Seriously, I think I've been wasting a lot of time on that utopic endeavour. I even wrote 2 long blog entries I deleted. To be honest, I'm quite proud of my 3D model but I fear Shapeways is in no way able to print it correctly. I've read countless forums and blogs to see how others have worked around their own models. I find out most of them end up with very rough models that looks very cheap once painted. The technology isn't advance enough to sustain what I consider to be a decent level of quality for the price.

All in all, printing my actual project in FUD, four shell at once to save on handling and shipping, would cost CDN $90 per car once completed. If the model were pristine I think I would be less reluctant. But paying this price for one car with a semi rough finish worth a 70s Life-Like offering just makes no sense. At this price, I'd rather start buying 40' NSC boxcars from True Line and remove their roof. At least, I'll have 2 superbly detailed and prototypical woodchip cars for one 3D print.

I think there's a long way to go in 3D printing. I'm not giving up hope, but feel the time isn't not right for this kind of project. In another hand, I would glady try 3D printing for items were a smooth steel-like finish isn't a prerequisite.

I'm left with one option: build the car from scratch and find a way to make the process easy to work as an assembly line. It would be time-consuming, but at least, the final project would look smoother.

If you think I'm wrong in my assumption, you can contact me to show me your succesful 3D prints in HO scale. I'm seriously looking for that. So far, I'm not that impressed by what I see around.

I'll be bold, but at some point, I feel I should try to build a few of them. In the past, each time I tried to reproduce some canadian prototype, a manufacturer picked up the project! Maybe I should start to build a Kaslo M420 just in case!

More seriously, I would gladly give a hand to any people wanting to cast this particular woodchip gondola. I think it would be a very interesting piece of canadian rolling stock that would fill a need.

Anyway, that didn't prevent me to work on my woodchip boxcars. Now I have 4 shells painted and partially decalled. One shell is almost completely modified and await grabirons and paint. 4 shells are ready to add details (doors, cast-on details and roof removed) and one shell still need to be prepared.

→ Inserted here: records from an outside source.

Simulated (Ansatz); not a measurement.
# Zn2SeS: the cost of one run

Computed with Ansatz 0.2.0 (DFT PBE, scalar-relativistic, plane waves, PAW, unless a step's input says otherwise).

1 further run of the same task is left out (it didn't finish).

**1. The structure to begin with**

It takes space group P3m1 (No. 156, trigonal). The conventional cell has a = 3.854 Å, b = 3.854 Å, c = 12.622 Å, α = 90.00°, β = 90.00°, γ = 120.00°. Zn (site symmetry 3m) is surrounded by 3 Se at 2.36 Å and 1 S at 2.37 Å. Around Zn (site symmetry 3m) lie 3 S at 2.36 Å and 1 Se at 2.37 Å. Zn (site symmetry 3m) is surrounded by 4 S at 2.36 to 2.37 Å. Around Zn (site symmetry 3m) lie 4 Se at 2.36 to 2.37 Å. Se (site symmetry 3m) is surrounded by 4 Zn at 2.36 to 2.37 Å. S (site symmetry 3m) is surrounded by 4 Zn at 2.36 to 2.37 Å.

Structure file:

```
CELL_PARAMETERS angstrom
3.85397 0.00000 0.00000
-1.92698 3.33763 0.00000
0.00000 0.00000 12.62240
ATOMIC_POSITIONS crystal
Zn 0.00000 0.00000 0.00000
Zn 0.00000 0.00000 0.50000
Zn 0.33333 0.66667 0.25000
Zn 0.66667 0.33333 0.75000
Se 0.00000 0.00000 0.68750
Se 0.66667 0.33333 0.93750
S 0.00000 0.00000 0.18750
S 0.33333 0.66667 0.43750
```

Today I received many detailing parts from Accurail and Tichy, so no reasons to not complete this project. However, I'll need to buy many decal sheets. It's only a shame that most manufacturers only have sheet with enough detail to complete one car. Once again, I'll end up with dozen of useless Microscale blue CN wet noodle. WILL THEY EVER UNDERSTAND THESE DECALS SHOULD BE PRINTED IN BLACK!!!!!!!!!!!! Once written to them and they told me they had "physical" reference for blue lettering... I've never seen a single one in two decades! Anyway, even the font they use to spell "Canadian National" is wrong. Maybe I should give CDS dry transfer a chance again.

Monday, February 2, 2015

A New Approach About CN Woodchip Gondolas

I’m actually thinking about ordering custom decals for my 3D printed CN woodchip gondola. These aren’t actually cheap to produce. In fact, when ordering, you try to cram graphics all over the small decal sheet to make sure you get the most out of your money. At this point, I’ll end up with more decals than I need for CN gondolas.

This brings us to the next step. When I rebuilt my gondola last weekend, I kind of love the results even with its obvious shortcomings. With Canadian dollar taking the plunge recently, it would be wise to print more gondolas. I would expect each shell to cost about 80$ now, without shipping! No way. But when you think about is, this gondola design is quite simplistic. My main problem was sanding flat surfaces smooth. So here’s the idea, why pay for smooth surfaces when you can build them with styrene. I could only print the required details at a lower cost and glue them on a generic styrene shell. Better, I could invest my money in a better and smoother printing material.

There are only a few parts on this model that are annoying to scratchbuild:
First, the underframe could be 3D printed with brake details, little cast on details and coupler boxes. Basically, that will give me a flat car on which I will build the superstructure. If you look closely at prototype picture, it is exactly what those gondolas are: a modern flat car with extensions.

  •  Second, I would print the post. Why? Because they have intricate fasteners that are very small and tiresome to cut and glue if done in styrene. One could only print the lower part and glue styrene shape for the rib but I don’t think it would be significant in terms of cost and assembly time. Also, the end result would be a little bit less neat depending on the skills of the builder. And think about it, if you have 3D printed ribs on hand, you can virtually build many woodchip car variations with a single style component.
  • Third, I would print the car’s top rib and its numerous small ribs. This part is a little could be scratchbuilt, but depending on the price, it’s worth to see what could be the final price.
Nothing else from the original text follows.